Soaring food prices caused by drought are devastating the poor, and the DA has called on the government to do something about it.
As at the end of June 2015, South Africa’s farming debt totalled R125bn, according to the February Agri SA report.
“With many farmers in the summer rainfall areas being unable to plant or facing severe livestock losses, it is likely that liquidity in the sector will deteriorate as a result of the drought,” reads the report.
Consumers are suffering as food prices skyrocket, particularly maize – the staple food of low-income households.
As a result of catastrophic drought, in 2016/2017 summer crops will be 25% lower than they were in 2015/2016. Livestock farmers have also suffered great losses. Last year, an estimated 40,000 cattle were lost to KwaZulu-Natal farmers, according to the Red Meat Producers Organisation.
“Given the drastically reduced plantings of summer crops, it is expected that livestock farmers will remain in a tight position as fodder is likely to be in short supply in the coming winter months,” the organisation reported.
South Africa is Africa’s biggest maize producer, trading around 40% of its maize within the Southern African Development Community. Due to decreased harvests and planting, the quantity of maize our country exports may drop to 630,000 tonnes. This is significantly lower than the 1.5 million tonnes that South Africa has exported for the last 10 seasons.
“The direct influence of reduced maize exports on the balance of payments is estimated to be R4.7bn,” says the report. Accordingly, South Africa may have to import between three million and five million tonnes of maize, at considerable cost.
Last week, the Democratic Alliance (DA) party requested that the government increase social grants at once, subsidise agriculture and food, and assist small businesses, i.e. vegetable and fruit vendors.
DA MP Annette Steyn presented a study on how food prices are impacting the nutrition of the poor, calling on the government to take a number of urgent steps.

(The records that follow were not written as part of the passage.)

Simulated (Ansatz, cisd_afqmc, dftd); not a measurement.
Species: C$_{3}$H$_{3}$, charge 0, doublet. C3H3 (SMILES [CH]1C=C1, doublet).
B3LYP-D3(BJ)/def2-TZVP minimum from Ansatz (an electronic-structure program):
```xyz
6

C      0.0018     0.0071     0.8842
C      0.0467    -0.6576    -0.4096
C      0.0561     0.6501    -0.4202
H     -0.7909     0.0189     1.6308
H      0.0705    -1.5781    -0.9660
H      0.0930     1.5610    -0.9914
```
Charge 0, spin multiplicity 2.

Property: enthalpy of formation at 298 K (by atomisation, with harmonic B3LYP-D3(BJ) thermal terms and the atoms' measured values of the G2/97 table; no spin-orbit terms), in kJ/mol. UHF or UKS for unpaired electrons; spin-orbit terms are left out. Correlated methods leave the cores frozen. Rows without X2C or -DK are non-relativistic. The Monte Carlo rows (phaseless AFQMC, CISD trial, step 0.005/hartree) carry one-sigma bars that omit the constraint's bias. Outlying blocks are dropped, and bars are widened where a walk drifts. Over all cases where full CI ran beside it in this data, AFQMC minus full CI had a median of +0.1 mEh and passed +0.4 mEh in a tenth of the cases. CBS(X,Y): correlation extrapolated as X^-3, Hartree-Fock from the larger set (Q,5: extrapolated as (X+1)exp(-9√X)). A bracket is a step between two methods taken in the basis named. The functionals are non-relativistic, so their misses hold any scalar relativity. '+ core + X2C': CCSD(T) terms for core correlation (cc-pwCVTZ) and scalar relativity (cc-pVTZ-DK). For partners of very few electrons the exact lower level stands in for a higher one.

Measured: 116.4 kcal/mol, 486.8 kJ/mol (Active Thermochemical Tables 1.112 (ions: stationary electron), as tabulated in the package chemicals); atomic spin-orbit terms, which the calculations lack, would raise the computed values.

Steps Government Need to Take:
• Declare drought as national disaster, just as many Southern African Development Community countries have done, thus activating relief measures
• Concentrated drought relief management supported by real political purpose, instead of fruitless rhetoric
• Discount coupons, food subsidies and grocery parcels for the at-risk poor
• Upgrade school feeding schemes
• Support small business vendors, particularly on pavements
• Long-term plan to safeguard national food security
The cost of a basic food basket that nourishes a family of five has risen by 16.2% during the last year, with social grants increasing by around 6%, said DA MP Karen de Kock.
Consequently, the income of a family that survives on social grants will be absorbed entirely by the cost of food, with nothing left over for other basic expenses.
Anecdotal evidence revealed that nearly a third of pavement fruit vendors went out of business during the previous year, said DA MP Henro Kruger.